Patio Edging: Summer 2012
Well, nowadays the big activity is reclaiming the portion of the patio taken over by plants and ants. I don’t know if I will take the project as far as it can go, but something was really ‘set off’ when I looked at how some ‘innocent’ plants, just doing their thing, cheerfully overran the boundaries of the patio.
You know how plants are: slow except that if it is Spring or Summer and there is a rain and for 2 or 3 weeks you don’t pay much attention a garden or yard can be overwhelmed with the changes. Suddenly, they seem fast. I saw the valiant little tufts of grass out there, and the blur [not caused by going without my eyeglasses actually] of where the patio ends and the yard begins. When I worked as an assistant gardener many years ago [which was druidry spiritual heaven, heads up OBOD] I got really into all that. Like most of you I have also seen beautiful images of temples covered or half covered by trees and there roots – plants minding their own business would probably take your house, car and family without a second thought. Normally, like with small cats, we just think it is funny because it impossible and unthreatening.
The other nice thing about this, is that my being out there working on that has caused at least a few interactions with neighbors. Today, for all 20 or 30 seconds if that, the interaction lasted, I admitted to a woman German neighbor who lives in a farm house more than one hundred years old…only part of which is habitable right now and there is a small tree literally growing out of the chimney…that what really happened is that I am a human who noticed that other humans built a patio and so I am beating back the plants and rediscovering the patio as it is now.
I have moved a lot of sand and admitted to the man from Kazahkstan days ago that the ants really make good use of the sand humans lay down on top of the ‘regular’ soil for the original setting in the bricks [of course it is brick, this is Germany] and as I pulled up plants and devastated numerous ant colonies I came up with lots of sand. In fact, I was out there with a little plastic bucket.
All the birds who live around here noticed.

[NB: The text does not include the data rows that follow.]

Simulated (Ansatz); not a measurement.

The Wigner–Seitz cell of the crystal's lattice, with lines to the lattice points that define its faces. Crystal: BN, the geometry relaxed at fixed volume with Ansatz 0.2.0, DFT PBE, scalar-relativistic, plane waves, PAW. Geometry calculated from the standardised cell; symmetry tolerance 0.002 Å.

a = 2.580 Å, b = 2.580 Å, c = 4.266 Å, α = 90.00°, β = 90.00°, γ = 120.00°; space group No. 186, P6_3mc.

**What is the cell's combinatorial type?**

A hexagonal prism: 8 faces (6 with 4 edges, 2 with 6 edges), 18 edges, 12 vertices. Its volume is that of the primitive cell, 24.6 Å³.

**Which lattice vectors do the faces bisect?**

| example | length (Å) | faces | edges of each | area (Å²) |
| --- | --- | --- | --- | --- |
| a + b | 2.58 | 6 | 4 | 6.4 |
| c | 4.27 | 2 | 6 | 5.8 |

You know sometimes, but not always, we forget that the animals and plants are also here and notice a bunch of stuff that humans …maybe ignore. Some human is exhibiting territorial behavior. If you are small and docile and want to feel intimidating just spend a week paying attention to how animals react to you when you move through.
Miriam, you remind us that we are all inter-connected–and all creatures on the planet have a relation. I must read some Wordsworth once again. Thank you for the inspiration!